How do you conquer vanity?


#2

How Do We Overcome Vanity?
Overcoming vanity, like any sin, takes time, effort, perseverance, and of course, the grace of God. But I’ve found these three habits helpful in my fight against this sin:

  1. Confession
    For me going to confession routinely is really helpful. Confession puts me back at the feet of the cross, reminds me of the amazing mercy of God, and in receiving that unceasing mercy and love I am humbled. And let me tell you–opportunities to be humbled are key to overcoming vanity.
    Full disclosure: About one week before I was asked to write this blog post, I was kneeling in the confessional, confessing…. you named it…. vanity. (The irony that I was asked to write about this very topic–why it is a sin and how to overcome it–was not lost on me. God really does have a way of answering our prayers in the most unexpected ways.)

For my penance, the priest told me to pray Psalm 8. As I read, I was struck by verses 4-6:

“When I see your heavens, the work of your fingers, the moon and stars that you set in place—What is man that you are mindful of him, and a son of man that you care for him? Yet you have made him little less than a god,crowned him with glory and honor.”

How true are these words. One of my favorite things to do during the summer is to lie on the beach at night–with the vast ocean crashing before me, the millions of grains of sand beneath me, and the trillions of stars above me–I am reminded just how small I am in the midst of all of God’s glorious creation, and there is such peace and comfort in that smallness. And then I marvel that our God, who created the oceans and the stars and the earth, has created each of us– you and me–in His image–and I am practically brought to my knees.

  1. Pray
    Be in constant dialogue with God. He knows all of your thoughts already, so you might as well be honest with Him! If you are struggling with body image, or what other people think of you, turn it over to God in prayer. Ask Him for the grace to grow in the virtue of humility…and be prepared to be humbled! Pray to be free from the fears of judgement, free from the bonds of perfectionism, free from the fear of other people’s opinions of you.

#3

We can best overcome vanity by understanding why it is that we are vain and filling that need inside ourselves.

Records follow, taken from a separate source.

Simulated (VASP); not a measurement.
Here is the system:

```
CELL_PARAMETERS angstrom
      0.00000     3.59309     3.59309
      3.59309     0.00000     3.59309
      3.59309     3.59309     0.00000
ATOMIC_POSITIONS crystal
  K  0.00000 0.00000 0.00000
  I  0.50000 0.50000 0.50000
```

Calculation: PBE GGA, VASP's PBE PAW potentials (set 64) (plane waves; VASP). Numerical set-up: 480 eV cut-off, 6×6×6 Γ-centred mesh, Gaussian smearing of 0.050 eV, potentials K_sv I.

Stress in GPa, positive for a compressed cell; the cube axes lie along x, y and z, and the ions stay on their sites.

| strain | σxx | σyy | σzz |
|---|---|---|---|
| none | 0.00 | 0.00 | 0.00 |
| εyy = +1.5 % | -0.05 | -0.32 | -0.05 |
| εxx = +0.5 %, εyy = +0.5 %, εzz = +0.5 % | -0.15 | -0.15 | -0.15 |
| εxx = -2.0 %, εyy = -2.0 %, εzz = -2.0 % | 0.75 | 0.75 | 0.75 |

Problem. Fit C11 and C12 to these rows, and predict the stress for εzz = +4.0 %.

Ask yourself first, why am I vain? Why do I want to feel proud about myself? My guess is that you want to feel good about yourself, but that you don’t. Or at least a part of you doesn’t, not deep down.

If this is the case, I think that the best way to counter this is to make you feel good about yourself in more satisfying ways. If vanity isn’t satisfying your need, consider what would. Think about things that might make you happy. Don’t just try to think of large ones, think of small ones as well. Would looking at pictures of cute kittens help you? Then do that. Would getting a soda make you feel better? Then do that. The key is to be kind to yourself. Do the things that make you feel good about yourself and you’ll increase your love yourself. I believe that only when you truly love yourself can you be fully happy. I also believe that being willing to like yourself at least a little is the first step. Doing things for yourself lets you like yourself more. Be a friend to yourself. Do nice things for yourself and protect yourself from things that are bad for you.


#9

Thank you!!


#7

Amen.


#10

Thank you!


#4

What you’re calling “vanity” is what I call “the craving for validation of conceptual self”. Conceptual self refers to a kind of identity that is based on the past – ideas, images, and narratives which the mind believes are “myself”, and which are stored as static memories – as opposed to a kind of self-recognition which is rich and alive in the moment.

This is a critical distinction in understanding the resolution of your question: true self cannot be stored in memory, it has to come alive in the moment. But we often don’t understand this – we want to take our “best self from memory” and pile up evidence that it’s permanent, real, and authentic.

That attempt to pile up such evidence is the mind struggling to validate something which is now stored in a flat, 2-dimensional, and “deceased” form… it’s like trying to pour water onto a dried plant, thinking it can come back to life.

So that is always an inauthentic effort, and when you sense “vanity”, that’s what you’re sensing – the confusion of trying to prove that a past-based concept of self is “who I really am”.

It’s a very anxiety-laden effort, because at a deeper level, the mind suspects that it’s own efforts at this are somehow missing the point or pretentious, and does not want to confront that concern… that produces anxiety, and so the individual builds up a sort of social and cognitive “wall” intended to keep that secret: “I suspect that I don’t really know who I am, but I’m trying to resuscitate and prove my best moments from the past so that others will validate them and I’ll feel like I know my true self”.


#8

Thank you!


#5

For me, that’s an EASY one.

I look, and look, and LOOK at GOD!!! That cures my vanity fast!

(In case anyone wonders how I “look at God” … I read the Bible, every day. God is all over it!)


#6

Yes, by the Word of God we can conquer.


#11

For me, one kind of vanity is looking for pleasing people, people’s respecting. By the grace and love of God in Christ , I was healed a lot. When I get to know the truth, who I am, how God look at me, my world view, value was changed. The perspective I look at myself and look at other people was changed. In the unconditional love of God, I was transformed. Amen!